Pacemaker Arbitrarily restarts service after 33 failure counter increments
Affects | Status | Importance | Assigned to | Milestone | |
---|---|---|---|---|---|
Mirantis OpenStack |
Invalid
|
High
|
MOS Maintenance |
Bug Description
Detailed bug description:
This report is related to https:/
In the conditions detailed above, and only in the customer environment, the neutron-dhcp-agent resource will be killed and will not be started again cleanly by the OCF scripts.
Pacemaker can see this, and based on log outputs it appears to try and start the process repeatedly over the course of 30-40 minutes, at an interval of once per minute. It is apparent that a failure counter is incrementing over this period.

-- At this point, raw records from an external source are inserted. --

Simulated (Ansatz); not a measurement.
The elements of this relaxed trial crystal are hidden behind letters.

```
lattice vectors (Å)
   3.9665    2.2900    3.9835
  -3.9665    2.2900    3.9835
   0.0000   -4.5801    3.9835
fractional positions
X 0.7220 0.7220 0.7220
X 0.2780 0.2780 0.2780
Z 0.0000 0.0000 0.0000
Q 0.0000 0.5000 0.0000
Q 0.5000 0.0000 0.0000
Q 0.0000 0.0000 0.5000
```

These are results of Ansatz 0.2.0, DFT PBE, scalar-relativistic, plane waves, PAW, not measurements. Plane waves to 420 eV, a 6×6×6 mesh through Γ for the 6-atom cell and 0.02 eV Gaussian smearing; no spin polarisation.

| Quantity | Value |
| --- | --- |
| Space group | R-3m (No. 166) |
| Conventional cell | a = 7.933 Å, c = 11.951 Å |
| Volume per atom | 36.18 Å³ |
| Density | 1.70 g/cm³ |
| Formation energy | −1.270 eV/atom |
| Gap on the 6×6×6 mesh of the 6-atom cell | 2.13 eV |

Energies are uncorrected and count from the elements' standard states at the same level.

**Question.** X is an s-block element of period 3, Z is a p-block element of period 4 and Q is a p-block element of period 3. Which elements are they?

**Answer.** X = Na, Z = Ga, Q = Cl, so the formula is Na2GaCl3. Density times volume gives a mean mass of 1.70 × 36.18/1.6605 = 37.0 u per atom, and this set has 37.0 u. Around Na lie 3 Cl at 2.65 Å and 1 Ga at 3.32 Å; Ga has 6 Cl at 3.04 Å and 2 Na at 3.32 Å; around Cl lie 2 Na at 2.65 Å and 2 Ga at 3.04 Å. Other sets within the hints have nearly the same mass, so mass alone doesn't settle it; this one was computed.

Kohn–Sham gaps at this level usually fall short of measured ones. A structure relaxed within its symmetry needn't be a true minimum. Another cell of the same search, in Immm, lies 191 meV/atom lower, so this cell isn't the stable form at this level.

After about 33 failures, PCS bans the resource, and then about 50 seconds later starts up the resource successfully. It is unclear what configurations in PCS govern this behavior, as the configuration for neutron-dhcp-agent do not appear to match what is being seen.
Steps to reproduce:
This is, so far, only reproducable in the customer environment.
Expected results:
PCS should start up the resource immediately after the issue reported in https:/
Actual result:
It takes 33+ minutes for the resource to be started up again, which involves the resource being banned even though there doesn't appear to be any sort of failure thresholds set in the resource configuration.
Impact:
Without knowing the precise configuration that governs this behavior, it appears to be arbitrary. Thus, the customer cannot set a timeout threshold on the fuel task that would account for this situation.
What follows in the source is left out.